Tried this, and it doesn't help, the system remains sensitive to the order.

It turns out that using compensated summation (Increment or Decrement) is not correct: these methods are only valid if the addend is smaller that the current value. For accelerations we don't have any guarantees to that effect, and it's clear that reordering the bodies will affect the final result. Experiments with Mathematica show that reordering the bodies results in an error which is of 52 bits at the beginning (fine) but which occasionally jumps to 40 bits. When these errors accumulate the trajectories of the planets end up being affected significantly (remember that the stock system is very unstable).

Using full double precision fixes the problem, but we probably don't want to pay the cost of 10 additions/subtractions instead of 1 in the inner loop of the force computation. For a stable solar system these inaccuracies have no effect whatsoever.

Code pushed to pleroy/1351.

Would either pairwise summation, or Kahan summation help this?

See the reference to "compensated summation" in the comment above, which is another name for "Kahan summation". Kahan summation can yield large relative errors for ill-conditioned sums. That's one of these cases.
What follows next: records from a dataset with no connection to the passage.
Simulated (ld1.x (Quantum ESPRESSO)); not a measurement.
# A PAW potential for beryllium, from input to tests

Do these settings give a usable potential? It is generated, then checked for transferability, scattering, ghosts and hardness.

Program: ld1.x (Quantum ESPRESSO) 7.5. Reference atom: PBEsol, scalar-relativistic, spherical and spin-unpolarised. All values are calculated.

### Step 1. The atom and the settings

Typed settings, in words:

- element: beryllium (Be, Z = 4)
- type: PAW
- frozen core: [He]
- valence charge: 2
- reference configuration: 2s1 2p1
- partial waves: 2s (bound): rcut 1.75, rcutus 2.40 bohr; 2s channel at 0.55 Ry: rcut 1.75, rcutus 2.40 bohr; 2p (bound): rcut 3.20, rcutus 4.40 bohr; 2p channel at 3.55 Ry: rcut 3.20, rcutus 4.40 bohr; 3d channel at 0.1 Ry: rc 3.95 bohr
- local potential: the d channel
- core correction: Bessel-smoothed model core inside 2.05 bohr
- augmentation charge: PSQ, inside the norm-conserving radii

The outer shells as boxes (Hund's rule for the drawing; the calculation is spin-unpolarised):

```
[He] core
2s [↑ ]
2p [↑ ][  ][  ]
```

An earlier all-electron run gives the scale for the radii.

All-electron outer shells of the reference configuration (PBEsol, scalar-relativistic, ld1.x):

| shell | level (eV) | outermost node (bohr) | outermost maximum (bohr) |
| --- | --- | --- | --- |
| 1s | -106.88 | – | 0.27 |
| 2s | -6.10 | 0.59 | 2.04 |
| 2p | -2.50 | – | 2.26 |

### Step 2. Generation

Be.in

And pairwise isn't helping enough?

Pairwise is less precise than Kahan and has the same conditioning properties.

The numerical analysis above was mostly done to check that the sensitivity to order doesn't hide a bug. It doesn't. Done. The problem of accurately predicting the Kerbin system over long periods of time is spectacularly uninteresting as that system is extremely unstable (on a scale of months in the stock game).